To resolve differences between House and Senate versions of a measure, Congress may establish a conference committee, composed of a House and a Senate delegation. Its task is to propose a final version of the measure, referred to as a conference report, for the approval of both houses. This report discusses rules that restrict the substance of what House conferees may agree to include in a conference report. For more information on legislative process, see http://www.crs.gov/products/guides/guidehome.shtml.
A conference has before it both a House and a Senate version of the same measure. In recent practice, these most often take the form of a House measure as passed by the House and a substitute for the entire text agreed to by the Senate, or vice versa. Often, the substitute from the second chamber (formally, an amendment in the nature of a substitute) reflects the text of a companion measure agreed to by that chamber. (Other possibilities exist, but all involve an amendment or amendments by one house to a measure agreed to by the other.)

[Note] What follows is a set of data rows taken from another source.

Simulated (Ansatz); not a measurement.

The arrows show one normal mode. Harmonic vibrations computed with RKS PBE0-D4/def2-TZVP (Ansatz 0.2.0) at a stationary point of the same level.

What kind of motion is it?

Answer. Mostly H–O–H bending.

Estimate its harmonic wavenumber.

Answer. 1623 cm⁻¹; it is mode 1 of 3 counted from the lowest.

House Rule XXII, clause 9, authorizes House conferees to negotiate only on matters in disagreement between the houses; that is, points on which the House and Senate versions of the measure differ. This rule permits conferees to reach an agreement that constitutes a "germane modification of the matter in disagreement." Conferees may, for example, propose a "conference substitute," a new amendment in the nature of a substitute as an alternative to both versions committed to conference. The conference proposal on each matter in disagreement must fall within the "scope of the differences" between the House and Senate versions. In general, this requirement means that conferees may not change or eliminate text agreed to by both houses, nor may they introduce any "specific additional matter" not included in either version. Also, they may not delete matter in such a way as to broaden the scope of the measure beyond both proposals.
If the two versions contain different provisions on the same subject, conferees must in general retain a provision on that subject. They may accept either the House or Senate version, or may propose a version intermediate between the two. The conference proposal may not be stronger than the stronger version or weaker than the weaker version. If only one house has a provision on a subject, then the position of the other house is implicitly that current law on the point should be maintained. The conferees may include the provision, omit it, or propose a version intermediate between it and current law.
In recent practice, conferees often include in their report provisions that either are entirely new or otherwise violate the scope requirement. A conference report containing provisions "outside the scope" is subject to a point of order in the House. If the Speaker sustains the point of order, the entire conference report is out of order and cannot be considered, because a conference report is a package agreement. It must be considered and disposed of as a unit; it may not be amended or broken up.
In this situation, conferees often ask the Committee on Rules to report a special rule for considering the conference report that waives the "scope" point of order. Alternatively, if little opposition is expected, the conference report may be called up on a motion to suspend the rules, which has the effect of waiving any points of order. The House may also waive points of order against a conference report by unanimous consent. All these procedures are also available to remedy other violations of conferees' authority.
For "money bills," conferees' authority is subject to important additional restrictions. Rule XXII, clause 5, restricts the authority of House conferees to accept Senate amendments to appropriation bills that change existing permanent law (called "legislative amendments") or make unauthorized appropriations, or Senate appropriations amendments to bills that are not appropriation bills. Rule XXII, clause 6, forbids House conferees from accepting a Senate revenue amendment to a House non-revenue bill.
In the past, if conferees reached agreements that violated these restrictions, they often reported their proposals as "amendments in technical disagreement." They would formally report that they could not reach agreement (a "conference report in disagreement"). They would then propose that the House resolve the disagreement by agreeing to the Senate version as amended by a new House amendment. Because these motions to "recede and concur with an amendment" are not subject to the restrictions applicable to conference reports, the text of the new amendment could embody the agreement that conferees had actually reached. This approach becomes inconvenient, however, when the position of one house is embodied in a single second-chamber substitute for the entire text, which has become routine even on appropriations bills.
Finally, House Rule XXII, clause 10, restricts the ability of House conferees to agree to include in a conference report provisions that originate in Senate language and are not germane to the measure as passed by the House. The rule subjects each provision of this kind to a separate point of order in the House. If the Speaker sustains the point of order, however, the conference report does not automatically become ineligible for consideration. Instead, a motion is in order to strike the nongermane matter from the conference report. If one or more motions to strike are agreed to, the conference report is considered as rejected. The rule then, however, permits the House automatically to consider a motion to recede and concur with an amendment consisting of the unrejected portion of the conference report.
For each nongermane Senate provision in a conference report, this mechanism permits the House to choose either to accept or reject it without killing the legislation as a whole. Similar procedures apply when Senate nongermane matter appears in an amendment reported from conference in (real or technical) disagreement.